Cone movement vs. frequency

[Nichol1997]

I am looking for the mathematical relationship between cone movement versus frequency. Lets say if a subwoofer was held in free-air and the amplitude was constant and the frequency was swept from 100 Hertz down, does the cone move more as the frequency is lowered?

[sreten]

Hi,

Yes it does. Excursion therextically would quadruple at 50Hz, and
be times 16 at 25Hz, but box alignments and reflexing change all
that. Use WinISDpro to look at excursion.

/sreten.

[Svante]

Sreten is right (as usual). If the frequency is lowered, the cone moves more. If the box is a closed box, the cone amplitude will be approximately proportional to 1/f² down to the cutoff frequency of the subwoofer. Below that frequency the amplitude of the cone will be approximately constant, but the sound level will decrease, approximately proportional to f².

[AndrewT]

Hi,
I am kind of new to this speaker lark, but that does not sound right.

I imagine a DC of 1Volt will cause the speaker Voice Coil to move to a new position. Let's suppose for a moment it moves 5mm.
Now apply a -1Vdc to the speaker and it will move the other way 5mm( provided the motor is symetrical).
Now apply a very low frequency square wave of 2Vpp and the speaker will move 10mmpp i.e. +-5mm.
Now apply a very low frequency sine wave of 2Vpp and again the speaker cone will move +-5mm (10mmpp).

I imagine that this speaker will continue to move 10mmpp as the frequency is increased to audio frequencies and continue to do so through some of the audio range.
A big exception is the range around resonance when the movement will increase substantially.

At high frequency the movement will decrease from the standard 10mmpp.
What is the hf displacement reduction frequency? I suspect it is related to energy absorbed by accelerating the cone and the inductance of the VC. Any predictions?

[Ron E]

Quote:

Originally posted by AndrewT
Hi,
I am kind of new to this speaker lark, but that does not sound right.

Svante and sreten know what they are speaking of.

At DC, the only thing that matters is stiffness, at ~3x resonance and up all that matters is mass, neglecting inductance. At resonance, the contributions of stiffness and mass are equal, and damping dominates.

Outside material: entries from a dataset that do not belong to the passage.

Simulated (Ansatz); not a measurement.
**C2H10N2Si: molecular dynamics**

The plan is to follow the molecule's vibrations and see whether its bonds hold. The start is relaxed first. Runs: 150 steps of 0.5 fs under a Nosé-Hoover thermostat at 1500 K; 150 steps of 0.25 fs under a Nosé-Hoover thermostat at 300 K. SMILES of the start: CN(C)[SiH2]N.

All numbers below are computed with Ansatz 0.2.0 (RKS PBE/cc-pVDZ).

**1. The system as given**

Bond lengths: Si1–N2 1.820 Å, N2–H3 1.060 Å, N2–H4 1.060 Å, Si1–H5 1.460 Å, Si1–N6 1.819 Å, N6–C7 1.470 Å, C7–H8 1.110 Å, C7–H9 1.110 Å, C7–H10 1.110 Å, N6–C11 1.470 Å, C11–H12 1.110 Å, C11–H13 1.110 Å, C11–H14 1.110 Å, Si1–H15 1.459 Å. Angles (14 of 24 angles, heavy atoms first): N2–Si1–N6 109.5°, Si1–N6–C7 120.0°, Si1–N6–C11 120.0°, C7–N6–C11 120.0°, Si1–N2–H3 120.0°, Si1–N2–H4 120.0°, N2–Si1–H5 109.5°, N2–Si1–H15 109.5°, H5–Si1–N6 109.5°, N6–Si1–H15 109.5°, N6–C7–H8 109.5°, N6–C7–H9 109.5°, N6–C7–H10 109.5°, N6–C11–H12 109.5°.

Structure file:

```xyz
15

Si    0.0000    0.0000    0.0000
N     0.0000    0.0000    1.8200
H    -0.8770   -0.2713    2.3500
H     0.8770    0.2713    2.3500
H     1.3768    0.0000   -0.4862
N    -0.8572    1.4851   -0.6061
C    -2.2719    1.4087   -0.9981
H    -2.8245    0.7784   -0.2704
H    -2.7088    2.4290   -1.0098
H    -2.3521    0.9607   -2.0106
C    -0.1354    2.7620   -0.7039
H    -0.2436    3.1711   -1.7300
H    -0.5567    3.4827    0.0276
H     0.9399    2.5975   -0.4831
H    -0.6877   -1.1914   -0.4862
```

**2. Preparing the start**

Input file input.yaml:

1/f^2 is correct - every time you halve frequency, excursion increases by 4 for the same SPL. The reason sealed boxes don't double with each halving below resonance is because the 12dB/oct rolloff reduces excursion requirements.

A speaker that had constant excursion with frequency would have a 12dB/oct rising response....

The excursion formula depends on whether the speaker is enclosed or not and what sort of enclosure there is. In free air, it acts the same as if it were in a very large box - like 10000 cubic feet or so so you can enter that into a program that calculates escursion.

[Nichol1997]

I have WinISD beta but it does not model the excursion of the driver. I just downloaded the pro version but it is asking for parameters of the driver that I don't have.

Is there a formula for excursion vs frequency for a ported enclosure? It is tuned to 14 Hertz. I know that around the tuning frequency the cone of the driver won't be moving much and most of the SPL will be coming from the port. So there probably is a complex relationship between the two, but for higher frequencies I would imagine there is a formula.

[AndrewT]

Quote:

1/f^2 is correct - every time you halve frequency, excursion increases by 4 for the same SPL.

That sounds right.

Quote:

Lets say if a subwoofer was held in free-air and the amplitude was constant and the frequency was swept from 100 Hertz down

he is asking about sweeping a constant amplitude and in free air. That is NOT constant SPL.
I think the three of you are talking about a constant SPL formula when the enquirer is asking about sweeping a constant signal voltage.

[sreten]

Quote:

Originally posted by AndrewT

I think the three of you are talking about a constant SPL formula when
the enquirer is asking about sweeping a constant signal voltage.

Hi,

My assumption is he meant constant SPL with a theorectical
driver that has a flat response and constant voltage drive.

We have all stated the above does reflect a practical reality.

/sreten.

[sreten]

Quote:

Originally posted by Nichol1997
I have WinISD beta but it does not model the excursion of the driver. I just downloaded the pro version but it is asking for parameters of the driver that I don't have.

Hi,

tick the "auto calculate unknowns" box at the bottom of the editor.

/sreten.

[Svante]

Maybe this graph helps of a butterworth aligned closed box helps?



The black curve is the response of the system, the red is the cone amplitude. Above the cutoff frequency (50 Hz) the cone amplitude is tilted by -12 dB/oct but the response is flat. Below the same frequency the response tilts by 12 dB/oct and the cone amplitude is flat.

It is at the low frequencies that the intiution works best.